Suppose $\mu = \mathcal{L} |_{[0,1]}$ where $\mathcal{L}$ is the Lebesgue measure on the real line.

Define $$f(x):= \begin{cases} 1 & \text{if } 0 \le x < \frac{1}{2} \\ -1 & \text{if } \frac{1}{2} \le x < 1 \end{cases}$$ Periodically extended with period $1$ on the whole real line. Define, for each $n \in \mathbb{N}$, $f_n(x) = f(nx)$. How can I prove $$ f_n \rightharpoonup 0 $$ in $L^p(\mathbb{R}, \mu)$, per every $p \in [1, + \infty)$?

I should prove that, taken $p \in [1, + \infty)$ and $q$ s.t. $\frac{1}{p}+\frac{1}{q} =1$ then, for each $g \in L^{q}(\mathbb{R}, \mu)$, we have $$ \lim_{n \to + \infty} \int_0^1 f(nx)g(x) dx =0 $$

Using the change of variables formula I only obtain $$\int_0^1 f(nx)g(x) dx = \frac{1}{n} \int_0^n f(x)g(x/n)dx $$ and I am not able to conclude from this.

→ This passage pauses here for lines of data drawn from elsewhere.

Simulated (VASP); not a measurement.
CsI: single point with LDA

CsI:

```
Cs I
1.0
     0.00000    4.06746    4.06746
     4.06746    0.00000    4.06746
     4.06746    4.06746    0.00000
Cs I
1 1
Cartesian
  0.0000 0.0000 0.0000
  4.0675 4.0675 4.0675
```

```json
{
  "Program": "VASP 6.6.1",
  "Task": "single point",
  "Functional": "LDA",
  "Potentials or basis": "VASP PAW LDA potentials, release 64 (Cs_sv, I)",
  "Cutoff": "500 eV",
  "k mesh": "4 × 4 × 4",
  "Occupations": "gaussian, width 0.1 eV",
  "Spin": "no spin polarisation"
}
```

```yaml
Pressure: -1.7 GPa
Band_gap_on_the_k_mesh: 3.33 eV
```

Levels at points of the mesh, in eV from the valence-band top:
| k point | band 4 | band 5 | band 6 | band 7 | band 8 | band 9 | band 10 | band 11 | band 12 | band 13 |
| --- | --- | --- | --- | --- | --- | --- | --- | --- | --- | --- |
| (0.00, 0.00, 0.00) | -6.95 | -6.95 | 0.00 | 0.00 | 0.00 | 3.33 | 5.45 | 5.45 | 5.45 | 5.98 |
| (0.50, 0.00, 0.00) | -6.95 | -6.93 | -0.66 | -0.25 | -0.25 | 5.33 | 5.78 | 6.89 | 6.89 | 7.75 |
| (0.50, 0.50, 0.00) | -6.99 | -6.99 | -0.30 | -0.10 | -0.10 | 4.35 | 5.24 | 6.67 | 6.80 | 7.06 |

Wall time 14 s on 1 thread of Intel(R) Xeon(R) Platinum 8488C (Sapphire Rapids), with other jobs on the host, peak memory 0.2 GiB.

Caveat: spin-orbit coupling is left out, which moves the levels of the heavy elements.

EDIT: Maybe I did it (using your advices) Take $\varphi \in C^{\infty}_c((0,1))$, then \begin{align*} \Biggl | \int_{\mathbb{R}} f_h(x) \varphi(x) \text{d} \mu(x) \Biggr |&= \Biggl | \frac{1}{n} \int_0^n f(x) \varphi(x/n) \text{d} x \Biggr | = \Biggl |\frac{1}{n} \sum_{i=0}^{n-1} \biggl ( \int_{i}^{i+\frac{1}{2}} \varphi(x/n) \text{d} x - \int_{i+\frac{1}{2}}^{i+1} \varphi(x/n) dx \biggr ) \Biggr |\\ & = \Biggl | \frac{1}{2n} \sum_{i=0}^{n-1} ( \varphi(x_n^{i,1}/n)-\varphi(x_n^{i,2}/n) \Biggr |= \Biggl | \frac{1}{2n} \sum_{i=0}^{n-1} \varphi'(\xi_n^i)\frac{ x_n^{i,1}-x_n^{i,2}}{n} \Biggr | \\ & \le \frac{1}{2n^2} \sum_{i=0}^{n-1} \| \varphi'\|_{L^{\infty}(0,1)} \le \frac{ \| \varphi'\|_{L^{\infty}(0,1)} }{2n} \overset{ n \to + \infty}{\longrightarrow} 0 \end{align*} By density we have also that the result holds for $\varphi \in L^q(\mathbb{R} , \mu) $ with $\frac{1}{p} + \frac{1}{q} = 1$.

Is it ok?

  • $\begingroup$ The idea is that in the integral $\int_0^1 f(x) g(x/n) dx$, $g(x/n)$ has more or less the same values on $[1/2,1]$ as it does on $[0,1/2]$ and so there is a cancellation effect. This is the same idea as the Riemann-Lebesgue lemma essentially. $\endgroup$ – Ian May 22 at 14:32
  • $\begingroup$ Should the integral be done on $[0,n]$ or on $[0,1]$ as you wrote? $\endgroup$ – Bremen000 May 22 at 14:34
  • $\begingroup$ You run the argument on $[0,1]$ (in material physics this is called a "cell problem") and then you wind up averaging the error estimates you get when you return to the full problem. $\endgroup$ – Ian May 22 at 14:55
  • $\begingroup$ Related ... see "Riemann-Lebesgue lemma" en.wikipedia.org/wiki/Riemann–Lebesgue_lemma $\endgroup$ – GEdgar May 22 at 15:55
  • $\begingroup$ @Ian do you think it is ok this way? $\endgroup$ – Bremen000 May 22 at 16:13

Notation: All functions below have period $1$.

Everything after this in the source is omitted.